Why do we need to protect vias? Here to answer is Gerry Partida, Director of Engineering at Summit Interconnect Technologies. Summit is an advanced technology manufacturer creating custom printed circuit boards. Summit focuses on complex rigid and rigid-flex products and offers extensive expertise in RF/Microwave applications. In today’s episode, Gerry will help us untangle IPC 4761 and get actionable info that you can apply to your designs.
Judy Voice Over: Welcome to Altium’s OnTrack Podcast where we talk to leaders about PCB design, tackling subjects ranging from schematic capture all the way to the manufacturing floor. I'm your host, Judy Warner. Please listen in every week and subscribe on iTunes, Stitcher, and all your favorite podcast apps. And be sure to check out the show notes at Altium.com/podcast where you can find great resources and multiple ways to connect with us on social media.
Judy Warner: Thank you so much, Gerry, for joining us today. We're so glad you could join us and share some of your wisdom from inside a board shop about vias.
Gerry Partida: I appreciate the opportunity to share the knowledge to help our end users have boards with no issues.
J: Yes. Wouldn't that be lovely? That's what we all shoot for, right? So one of our listeners, Jesus Castanani, I believe it is. Jesus, so sorry if I butchered your name, but Jesus wrote to us asking us specifically about via protection. And I know there's a lot of ways to skin that cat. So can you tell us a little bit - first of all, let's just start with the obvious one - why protect vias?
G: This is an excellent question, and there are decisions that designers can make that will impact cost and delivery, and sometimes it doesn't make sense why we have certain types of via protection, but I'll kind of go down the list. The document IPC4761 covers the design guidelines for via protection. And most of them are talking about coverage, whether you’re capping on one side or the other with liquid photo imageable solder mask; which they don't recommend as a cap to make it sealed. Although it does work most of the time with a smaller end via and a high aspect ratio, and then they also have dry film solder mask coverage, which is not common but it is used and it has certain applications for it. And then there are combinations of capping one side versus the other side - it’s not a good idea to cap with solder mask on one side and we'll discuss that, and then you can have both dry film solder mask with solder mask over or a via plugged with solder mask and capped over with solder mask or not. We have both designs that we built for our customers, and the last one where you take a via, you plate it shut, you epoxy fill it and plate it over, and you can do via in pad, which is a type seven, and is very popular these days for high density interconnect. But there are considerations to take for wrap plating and the amount of copper it builds up on a layer that requires epoxy filling.

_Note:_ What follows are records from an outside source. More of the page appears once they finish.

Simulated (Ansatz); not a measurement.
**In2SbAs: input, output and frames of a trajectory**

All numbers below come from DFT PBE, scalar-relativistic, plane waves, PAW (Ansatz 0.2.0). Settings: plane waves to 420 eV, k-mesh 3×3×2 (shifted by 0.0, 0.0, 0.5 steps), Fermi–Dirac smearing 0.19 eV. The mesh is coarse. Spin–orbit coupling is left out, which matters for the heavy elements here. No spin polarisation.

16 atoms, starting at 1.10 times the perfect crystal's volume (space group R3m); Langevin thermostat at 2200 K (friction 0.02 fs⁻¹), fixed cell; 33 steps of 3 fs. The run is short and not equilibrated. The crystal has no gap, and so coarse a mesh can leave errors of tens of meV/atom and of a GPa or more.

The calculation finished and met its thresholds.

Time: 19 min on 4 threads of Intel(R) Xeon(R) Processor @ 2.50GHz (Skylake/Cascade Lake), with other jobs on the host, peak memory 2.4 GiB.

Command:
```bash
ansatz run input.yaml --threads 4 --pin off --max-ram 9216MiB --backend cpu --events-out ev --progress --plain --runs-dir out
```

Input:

J: Now all of this is basically to protect the via or enable HDI, but also affects solderability issues when it gets to assembly.
G: Right. So, sometimes the protection is to prevent solder paste from going down a via that's open to the other side of the board and causing defects or solder inside, and the second when they do the secondary side, what will that solder do? Will it cause a solder ball as the moisture builds and explodes it out? Sometimes, and I've seen actual pictures, where they use dry film solder mask on one side of the board because the board is so hot on one side they’re blasted with cold air and it actually causes condensation, and ice builds up on the board.
G: We don't want any moisture to go through the board, so that's like a level of protection that's extremely high. There are times when they want to seal it so that there's no chemistry leaking in there and getting trapped. So, that's another type of protection from processes that we will do following on, as well as in assembly. When it comes to the via protection with a surface finish like ENIG, you cannot have one side covered in a via and the other side open. As we process ENIG, we have to have both ends of the hole open and what happens if you cover one side - the first thing you do is micro etch, then prepare the surface. The next thing is you palladium seed. The problem is, the micro etch is now stuck in this cave, where it's capped on one side and we can rant as much as we want, but you sometimes don't get it at the back end of the hole.
J: Does it create a vacuum?
G: No, what happens is it stops the palladium. Nickel does not go directly to copper, it goes to palladium.
G: So you have the palladium, seed the surfaces of the outer layer. But if you have a via that was capped one side and there's some micro-etch, it’ll leech out in the bath and prevent palladium from seeding on your surface mount lands, then you don't get any nickel...
J: Oh, interesting.
G: -and you have a dark pad. So, we have to have both sides of those holes open. If you do solder mask over bare copper and call out ENIG, we have to open the side that you cover with mask, even though we put solder mask everywhere, we leave it open, we do ENIG, and then we have to do an additional imaging, develop, screening and curing solder mask and it adds these extra process steps and time to build your board. And then you have to worry about is the via too close to a land, that when we cap this, we don't bleed onto the surface mount land. So, these are things to take into consideration, that when you do certain surface finishes–even covered both sides–we actually open both sides for ENIG, no matter what.
J: Yeah, that makes sense. It seems like I remember, at least back in the day, it was practice where we put a dry film over. It could cause a blowhole and the heat would build up and blow the mask out at assembly if you trap moisture. So I mean, it seems like these days, though, a lot of people are filling with conductive epoxy and capping.
G: On non-conductive primarily.
J: Oh, non-conductive, sorry. Yeah, so conductive has sort of gone, by the way correct?
G: Yeah and I can share some of the reasons why.
J: Okay, so why don't we just jump in.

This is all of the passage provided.